The long-term, quiet glory of dividends

In 2001 when I was putzing around the Berkshire Hathaway annual meeting in Omaha, Nebraska, I noticed Warren Buffett was selling (selling, not giving away - it's Buffett after all), an official T-shirt with his logo. The logo was a fist grabbing cash, and the artistic level was so low I assumed Buffett did it himself.

Even for an event dubbed the "Woodstock of Capitalism," it seemed crass. Buffett apparently agreed, and a few years later it disappeared completely, so much so that I had trouble finding it for this newsletter. But thanks to the Wayback Machine on the Internet, I was able to unearth an archived image of the shirt:

But inside that logo is a good lesson. If you are going to invest well, cash matters. As an owner you need to be paid. Stocks and index funds generally pay their owners through quarterly dividends, as we learned last month. Today I want to peel that dividend onion back a little more.

The importance of receiving maximum dividends cannot be overstated. John Bogle, the founder of Vanguard, gave a speech to a financial regulatory body in 2007, demonstrating that 95% (yes, you read that right: 95%) of the compound long-term return of the S&P 500 from 1926 to 2007 was due to dividend income. $10,000 invested in 1926 without dividends was worth $1,225,321 in 2007, but with dividends reinvested it was worth a stunning $34,094,516.

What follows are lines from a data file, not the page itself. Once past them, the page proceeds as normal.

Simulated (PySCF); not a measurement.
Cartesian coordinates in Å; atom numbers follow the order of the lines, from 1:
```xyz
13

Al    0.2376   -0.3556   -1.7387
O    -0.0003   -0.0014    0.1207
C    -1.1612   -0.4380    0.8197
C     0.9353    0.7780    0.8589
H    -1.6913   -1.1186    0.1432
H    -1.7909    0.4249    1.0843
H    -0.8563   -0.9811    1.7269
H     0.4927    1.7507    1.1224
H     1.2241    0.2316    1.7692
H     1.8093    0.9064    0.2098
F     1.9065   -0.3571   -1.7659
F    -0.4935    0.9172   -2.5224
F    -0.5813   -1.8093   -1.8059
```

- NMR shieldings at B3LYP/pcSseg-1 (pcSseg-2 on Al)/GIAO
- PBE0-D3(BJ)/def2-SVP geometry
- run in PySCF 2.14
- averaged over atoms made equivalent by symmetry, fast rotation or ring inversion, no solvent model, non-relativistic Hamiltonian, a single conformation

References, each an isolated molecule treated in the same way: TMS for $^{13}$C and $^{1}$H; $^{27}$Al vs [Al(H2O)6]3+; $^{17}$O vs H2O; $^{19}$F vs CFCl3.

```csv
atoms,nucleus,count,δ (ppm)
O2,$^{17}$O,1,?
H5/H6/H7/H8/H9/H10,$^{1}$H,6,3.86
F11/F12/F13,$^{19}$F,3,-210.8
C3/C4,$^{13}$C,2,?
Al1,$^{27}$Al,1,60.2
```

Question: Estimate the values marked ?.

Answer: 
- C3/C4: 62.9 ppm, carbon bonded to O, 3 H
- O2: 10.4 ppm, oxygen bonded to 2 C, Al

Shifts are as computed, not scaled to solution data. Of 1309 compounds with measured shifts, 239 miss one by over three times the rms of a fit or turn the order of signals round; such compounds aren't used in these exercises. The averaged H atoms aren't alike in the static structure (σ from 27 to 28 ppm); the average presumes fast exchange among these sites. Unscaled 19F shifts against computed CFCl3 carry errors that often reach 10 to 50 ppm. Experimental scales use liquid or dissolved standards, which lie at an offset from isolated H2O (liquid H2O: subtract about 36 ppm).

How could that be - that result seems, at a cursory glance, to be impossible. It's due mathematically to the surplus return of the dividend payments each year. If you added that extra return regularly, and compounded it, you achieved a long-term numerical explosion. It's the surplus in the annual percentage number that creates the seemingly magical effect.

Bogle went on to say, in his 2007 speech:

"These stunning figures would seem to demand that mutual funds highlight the importance of dividend income. But in this era of “total return,” income is virtually ignored. Why? Because dividend income plays a remarkably small role in equity fund returns. Today, in fact, the average domestic stock fund is offering a dividend yield of just 0.4 percent. Where did all the income go? It was slashed by fund expenses. The expense ratio of domestic stock funds averages 1.4 percent, reducing the funds’ gross dividend yield of 1.8 percent to 0.4 percent. Unsurprisingly, then, it appears that the average stock fund earns the stock market’s present dividend yield of 1.8 percent and then consumes fully 80 percent of that yield in fees and expenses."

And with that consumption of the dividends by mutual fund managers and investment companies, occurring quietly in a place that is hard to see, goes many Americans' retirement, drifting away quietly like chimney smoke on a cold Vermont morning.

Keep in mind these are the dividend amounts that the funds are receiving. It is a separate question whether the corporations themselves should be paying back dividends or using their cash flow to buy back shares. That topic we'll explain in a future newsletter, when you need something exciting to jazz up your weekend.

As a student of dividends, even I was amazed by Bogle's remarks. But I've come to believe it is one of the greatest observations in finance ever recorded. Charlie Munger, Buffett's partner, once took a break from hawking T-shirts and commented that "there are answers worth billions of dollars in a $30 history book." This insight, in my opinion, is one of them.